As the newspaper horizons expanded, so grew the profession of newspaper correspondent. Who were they? There not much biographical data for most, and what can be studied is not statistically significant, but nonetheless useful. Of seventy-eight Northern war correspondents for whom the data is relatively complete, four out of five had been in newspaper work before the war. More than half had been born in a city. Three women reported from Washington. There was at least one black correspondent: Thomas Morris Chester of the Philadelphia Press. There was a smattering of lawyers and schoolteachers. One journalist was a professional mariner. At least two had served a prison term. The average age was in the late twenties; half a dozen were nineteen or less when the war started—Joe Robinson of the Philadelphia Inquirer was sixteen. Some were immigrants; nineteen-year-old Joe McCullagh from Ireland, eight years in America; twenty-six-year-old Henry Villard, born Ferdinand Heinrich Gustav Hilgard, who left his native Bavaria in 1853 and borrowed the name of a former schoolmate to hide from his father, who wanted to put him in the army back home. Of the fifty for whom educational background is available, nearly half had attended college. Notable among the artists: Thomas Nast was twenty, Winslow Homer twenty-one.

The pay was, well, adequate. When the war began, a New York-based staffer for the Tribune earned about as much as a captain in the Union Army, roughly $27 a week; space-rates for free-lance writers began at $7.50 a column. A presumed glamor may have drawn some to the job; travel, meeting famous people, and for many, the journey began with a few unsolicited letters to a newspaper. However, most papers received far more letters than could ever be printed, and rather than an offer of encouragement, the editor's response was more likely to be along the lines suggested in one reporter's post-war memoir: "My Dear Sir—Your article has unquestionable merit; but by the imperative pressure of important news upon our columns, we are very reluctantly compelled . . .etc." Of course, many new reporting jobs opened up the moment the war began--but any presumed glamor quickly evaporated at the first sight of mangled dead.
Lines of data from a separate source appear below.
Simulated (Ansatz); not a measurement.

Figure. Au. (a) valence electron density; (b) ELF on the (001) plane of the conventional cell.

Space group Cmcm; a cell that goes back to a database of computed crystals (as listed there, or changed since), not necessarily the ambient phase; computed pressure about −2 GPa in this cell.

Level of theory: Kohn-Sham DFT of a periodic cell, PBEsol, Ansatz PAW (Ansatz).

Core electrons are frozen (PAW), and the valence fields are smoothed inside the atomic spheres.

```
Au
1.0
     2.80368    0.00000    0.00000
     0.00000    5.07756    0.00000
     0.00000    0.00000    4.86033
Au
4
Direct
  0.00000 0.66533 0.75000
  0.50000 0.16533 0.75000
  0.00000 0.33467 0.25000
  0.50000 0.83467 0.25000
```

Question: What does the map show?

By general policy, few reporters were allowed to write under their full names. Some were permitted use initials, but most articles in most papers were published unsigned or under fanciful nicknames: Whitelaw Reid of the Cincinnati Gazette was "Agate," Franc Wilkie of the New York Times was "Galway." Richmond correspondent George W. Bagby covered for newspapers in South Carolina, Alabama, Louisiana and Georgia under the pseudonyms, respectively, Hermes, Gamma, Malou and Pan.

Bennett had long insisted on anonymity for Herald reporters; Sam Wilkeson, while the New York Tribune Washington bureau chief, advised his editor, "The anonymous greatly favors freedom and boldness in newspaper correspondence. I will not allow any letter writer to attach his initials to his communications, unless he was a widely known & influential man like Greeley or Bayard Taylor . . . . Besides the responsibility it fastens on a correspondent, the signature inevitably detracts from the powerful impersonality of a journal."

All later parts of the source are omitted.